First, Din paid a visit to his best friend Peli Motto (could you imagine just a few years ago saying that Amy Sedaris would be a fixture of a Star Wars TV show?), who was in the middle of scamming some poor Rodian in the midst of Boonta Eve celebrations. Boonta Eve, of course, is the day Tatooinians celebrate the time a Hutt named Boonta Hestilic Shad’ruu became a god, but obviously everyone knows that. (It’s also a traditional podracing holiday, which is probably how most people are aware of it.)
Din asks Peli if she has a memory unit for an IG unit, which in Star Wars is like asking for one of those old iPod cables with the wide plug, so she offers to give him R5-D4 instead. He initially refuses, saying he wanted IG-11 so he could send him spelunking into the depths of Mandalore and figure out whether or not the planet is really “cursed” (and here we thought Din wanted to rebuild IG-11 so they could be friends, or maybe so he could ask if a second season of Our Flag Means Death will ever happen), but Peli convinces him to take the astromech droid because of his experience working with the Rebellion. (I’ll have more to say about that below.)
And that’s apparently that for IG-11, who will now just rot in the hands of those Babu Friks from last week, because Din Djarin, Grogu, and R5 wasted no time in hopping over to Mandalore to finish up that quest. TV seasons are usually longer than two episodes, but like I said, Din Djarin gets shit done. Or he would, if he weren’t occasionally a bit of a dummy—and I mean that as a compliment. One of the nice things about this show is that Din Djarin can be overly naïve and optimistic, because his faith in his fringe Mandalorian cult is so strong that he constantly assumes it will protect him.
But before Din gets in trouble, he lands on the surface of Mandalore—which is bombed to hell and looks like shit but does not seem to be ravaged by a magical curse, hmmm—and sends R5 out to do some recon. I loved this sequence, which kept the camera either in Din’s cockpit or pointing at him from outside, meaning we get these big wide shots of the planet’s surface as R5 rolls away further and further from the ship, which steadily increases the tension. Throw in Din and Grogu watching R5’s position on a little motion sensor screen, and it’s a nice bit of Jaws/Alien drama.
R5 gets scared by some troll monsters (we later learn they’re called Alamites), and Din hops out to go help…even though they really do a number on him at first, and he just barely survives by poking at them with the Darksaber. But it turns out that the air on the planet is breathable, so Din and Grogu drop down into the Civic Center (I maintain that it’s weird that they called it that) to look for the mines that contain the Living Waters. This is where Din’s naiveté gets him in trouble: He finds an old, discarded Mandalorian helmet, and rather than being suspicious, he picks it up and falls into a trap where a big crab robot snatches him up and carries him away.

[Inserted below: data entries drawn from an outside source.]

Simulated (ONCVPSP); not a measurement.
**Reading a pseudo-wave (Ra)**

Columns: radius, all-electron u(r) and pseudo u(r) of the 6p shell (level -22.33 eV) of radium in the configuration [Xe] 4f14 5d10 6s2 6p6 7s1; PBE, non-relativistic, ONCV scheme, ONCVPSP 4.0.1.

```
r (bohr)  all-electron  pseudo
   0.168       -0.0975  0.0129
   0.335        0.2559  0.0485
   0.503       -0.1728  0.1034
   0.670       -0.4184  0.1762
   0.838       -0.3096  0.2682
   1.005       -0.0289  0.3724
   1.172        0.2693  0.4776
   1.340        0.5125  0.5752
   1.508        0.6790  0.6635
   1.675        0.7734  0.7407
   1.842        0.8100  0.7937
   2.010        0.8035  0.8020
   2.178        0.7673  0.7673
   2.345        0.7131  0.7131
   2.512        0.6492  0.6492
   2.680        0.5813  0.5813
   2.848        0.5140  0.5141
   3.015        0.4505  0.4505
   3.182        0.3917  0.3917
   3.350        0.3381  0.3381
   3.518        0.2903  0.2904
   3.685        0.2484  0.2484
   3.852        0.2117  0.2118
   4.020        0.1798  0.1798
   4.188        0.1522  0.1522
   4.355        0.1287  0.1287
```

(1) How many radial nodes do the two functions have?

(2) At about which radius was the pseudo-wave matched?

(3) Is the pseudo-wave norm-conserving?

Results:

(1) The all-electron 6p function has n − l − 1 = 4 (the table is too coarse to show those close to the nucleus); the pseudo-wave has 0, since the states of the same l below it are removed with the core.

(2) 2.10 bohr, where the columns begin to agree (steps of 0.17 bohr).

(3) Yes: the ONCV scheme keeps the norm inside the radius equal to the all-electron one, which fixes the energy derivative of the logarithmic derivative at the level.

Grogu tries to go help, but it turns out that the crab robot actually houses a smaller cyborg-like creature with spindly limbs and tubes who has a big collection of old Mandalorian junk, and he spots Grogu and chases him off. We never do find out what this guy’s deal is, but he’s definitely a creep. He tries to steal Din’s blood for some reason! That’s gross!
Din sends Grogu off to ask Bo-Katan for help, which requires Grogu to use the Mandalorian navigation skills that Din keep telling him to learn. Actually, he just points at a map and R5 does all of the work, but Grogu’s a 50-year-old baby. We can give this to him. They show up at Bo-Katan’s castle, and she’s doing the exact same thing she was doing last week: sitting on a big chair and having a bad attitude. But when she realizes it’s just Grogu who came to see her, she agrees to go help.
Once back on Mandalore, Bo-Katan effortlessly wrecks the troll guys that gave Din a hard time earlier, even spotting them waiting for her to pass by at one point, and then she quickly executes the spiny mecha creep with the Darksaber before he can drink all of Din’s blood—proving, again, that she’s probably better suited to rule Mandalore and wield the Darksaber than Din is.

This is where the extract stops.